Win Win

Win Win is the latest by writer-director Tom McCarthy.

Paul Giamatti stars in Win Win, the latest comedy-drama by writer-director Tom McCarthy.

Paul Giamatti stars in Win Win, the latest comedy-drama by writer-director Tom McCarthy.

Comedy-Drama Shows Class

Here’s a ‘small’ film with a big heart

Writer-director Tom McCarthy has carved out an impressive niche for himself, first with the quirky Station Agent and several years later with The Visitor, which got Richard Jenkins an Oscar nomination for his portrayal of an emotionally shut-down professor dragged back into the messy business of living when he discovers a squatter in his little-used second apartment. McCarthy’s latest, Win Win, is a slighter film, but there’s lots of truth in this amiable comedy-drama about some well-meaning people who get into a scrape that proves to have surprising consequences.

Paul Giamatti stars as Mike, a lawyer with so few clients that he can’t even afford to replace the boiler that groans like a lost soul in the basement of the building where he works. He’s married to down-to-earth Jackie (Amy Ryan, of HBO’s The Wire), with whom he has two young children. Mike used to wrestle when he was in high school and is an assistant coach there now — partly because he needs the stipend, partly because he’s a good guy. The plot starts to turn over when, with his debts piling up, Mike pulls a bit of a fast one with an older client named Leo (Burt Young) who is in the early stages of dementia. Out of the blue, Leo’s teenage grandson shows up from out of town and because he has nowhere to stay, Mike and Jackie take him in. The kid has amazing wrestling skills — something Mike’s team is woefully short of — and then, with things finally going Mike’s way, the kid’s junkie mom is released from rehab and shows up in town . . . with designs on both her son and on Leo’s money. So, will Mike have the guts to expose his own shady deal in order to protect his client?
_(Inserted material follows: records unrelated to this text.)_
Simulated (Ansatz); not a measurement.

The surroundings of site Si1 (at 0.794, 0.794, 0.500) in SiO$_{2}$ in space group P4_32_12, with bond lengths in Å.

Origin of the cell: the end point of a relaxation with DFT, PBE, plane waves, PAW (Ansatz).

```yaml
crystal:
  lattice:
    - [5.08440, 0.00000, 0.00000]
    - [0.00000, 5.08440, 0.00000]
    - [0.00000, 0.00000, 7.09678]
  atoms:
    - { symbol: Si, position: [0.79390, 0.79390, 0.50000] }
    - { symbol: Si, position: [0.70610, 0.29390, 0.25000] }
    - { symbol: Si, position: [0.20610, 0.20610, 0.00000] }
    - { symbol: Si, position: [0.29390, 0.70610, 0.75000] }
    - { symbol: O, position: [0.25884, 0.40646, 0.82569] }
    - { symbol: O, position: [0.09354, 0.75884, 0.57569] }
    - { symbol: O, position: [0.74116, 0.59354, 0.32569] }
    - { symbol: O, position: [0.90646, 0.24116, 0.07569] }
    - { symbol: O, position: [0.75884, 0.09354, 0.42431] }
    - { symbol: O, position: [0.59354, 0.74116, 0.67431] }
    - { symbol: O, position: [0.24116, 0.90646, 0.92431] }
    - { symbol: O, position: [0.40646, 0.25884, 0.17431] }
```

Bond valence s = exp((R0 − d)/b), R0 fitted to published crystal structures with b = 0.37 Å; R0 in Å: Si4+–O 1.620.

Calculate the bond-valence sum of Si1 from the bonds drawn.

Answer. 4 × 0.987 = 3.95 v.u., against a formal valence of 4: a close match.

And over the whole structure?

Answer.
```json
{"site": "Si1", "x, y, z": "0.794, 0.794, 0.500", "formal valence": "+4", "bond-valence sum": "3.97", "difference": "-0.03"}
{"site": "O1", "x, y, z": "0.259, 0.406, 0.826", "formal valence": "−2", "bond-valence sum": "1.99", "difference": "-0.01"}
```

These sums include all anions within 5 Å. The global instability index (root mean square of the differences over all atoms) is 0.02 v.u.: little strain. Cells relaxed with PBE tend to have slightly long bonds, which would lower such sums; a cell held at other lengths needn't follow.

Win gets off to a slow start but proves to be a winner all the way. The characters are all refreshingly ordinary and believable in their mix of flaws, foibles, and underlying sense of decency. The performances are spot on, particularly Bobby Cannavale’s slyly hilarious turn as Terry, Mike’s long-time buddy who is in a neurotic, emotionally regressive slump since his wife kicked him out of the house and took up with the guy who had been doing their home renovations. Highly recommended!